I’m a huge fan of MOOCs (Massive Open Online Courses). I am always on the hunt for something new to learn to increase my knowledge and productivity; and because I run a blog, MOOCs provide fodder for me to share what I learn.
I recently took the Data Visualization class offered by the University of Illinois at Urbana-Champaign on Coursera. The class is offered as part of the Data Mining specialty of six courses that when taken together can lead to graduate credit in its online Master of Computer Science Degree in Data Science.
Ok enough with the brochure items. For the first assignment I constructed a visualization based upon temperature information from NASA’s Goddard Institute for Space Studies (GISS).
In order to understand the data, you have to understand why temperature anomalies are used as opposed to raw absolute temperature measurements. It is important to note that the temperatures shown in my visualization are not absolute temperatures but rather temperature anomalies.
Here’s an explanation from NOAA:
“In climate change studies, temperature anomalies are more important than absolute temperature. A temperature anomaly is the difference from an average, or baseline, temperature. The baseline temperature is typically computed by averaging 30 or more years of temperature data. A positive anomaly indicates the observed temperature was warmer than the baseline, while a negative anomaly indicates the observed temperature was cooler than the baseline.”
Interpreting the Visualization
The course leaves it up to the learner to decide which visualization tool to use in order to display the temperature change information. Although I have experience with multiple visualization programs like Qlikview and Power BI, Tableau is my tool of choice. I didn’t just create a static visualization, I created an interactive dashboard that you can reference by clicking below.

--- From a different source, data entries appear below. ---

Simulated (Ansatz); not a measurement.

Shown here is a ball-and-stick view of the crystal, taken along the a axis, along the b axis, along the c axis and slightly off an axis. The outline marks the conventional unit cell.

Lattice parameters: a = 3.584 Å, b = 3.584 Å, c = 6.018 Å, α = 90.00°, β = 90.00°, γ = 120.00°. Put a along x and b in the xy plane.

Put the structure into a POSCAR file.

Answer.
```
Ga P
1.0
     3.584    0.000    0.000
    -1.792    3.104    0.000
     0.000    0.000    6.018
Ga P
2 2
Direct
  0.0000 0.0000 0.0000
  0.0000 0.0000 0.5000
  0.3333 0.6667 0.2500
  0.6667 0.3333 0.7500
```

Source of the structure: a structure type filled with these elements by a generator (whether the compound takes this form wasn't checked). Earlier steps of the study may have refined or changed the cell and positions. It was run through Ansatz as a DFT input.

From a data perspective, I believe the numbers in the file that the course provides is a bit different than the one I am linked to here but you can see the format of the data that needs to be pivoted in order to make an appropriate line graph.
All of the data in this set illustrates that temperature anomalies are increasing from the corresponding 1951-1980 mean temperatures as years progress. Every line graph of readings from meteorological stations shows an upward trend in temperature deviation readings. The distribution bins illustrate that the higher temperature deviations occur in more recent years. The recency of years is indicated by the intensity of the color red.
Let’s break down the visualization:
Top Section Distribution Charts:
- There are three sub-sections representing global, northern hemisphere and southern hemisphere temperature deviations
- The x axis represents temperature deviations in bins of 10 degrees
- The y axis is a count of the number of years that fall between the binned temperature ranges
- For example, if 10 years have a recorded temperature anomaly between 60 and 69 degrees, then the x axis would be 60 and the y axis would be 10
- Each 10 degree bin is comprised of the various years that correspond to a respective temperature anomaly range
- For example in the picture above, the year 1880 (as designated by the tooltip) had a temperature anomaly that was 19 degrees lower than the 30 year average. This is why the corresponding box for the year 1880 is not intensely colored.
- Additionally, the -19 degree anomaly is located in the -10 degree bin (which contains anomalies from -10 to -19 degrees)
- These aspects are more clearly illustrated when interacting with the Tableau Public dashboard
- The intensity of the color of red indicates the recency of the year; for example year 1880 would be represented as white while year 2014 would be indicated by a deep red color
Bottom Section Line Graph Chart:
- The y axis represents the temperature deviation from the corresponding 1951-1980 mean temperatures
- Each line represents the temperature deviation at a specific geographic location during the 1880-2014 period
- The x axis represents the year of the temperature reading
In the above picture I strip out the majority of lines leaving only the global deviation line. Climate science deniers may want to look away as the data clearly shows that global temperatures are rising.
All in all I thought it was a decent class covering very theoretical issues regarding data visualization. Practicality is exclusively covered in the exercises as the class does not provide any instruction on how to use any of the tools required to complete the class. I understand the reason as this is not a “How to Use a Software Tool” class.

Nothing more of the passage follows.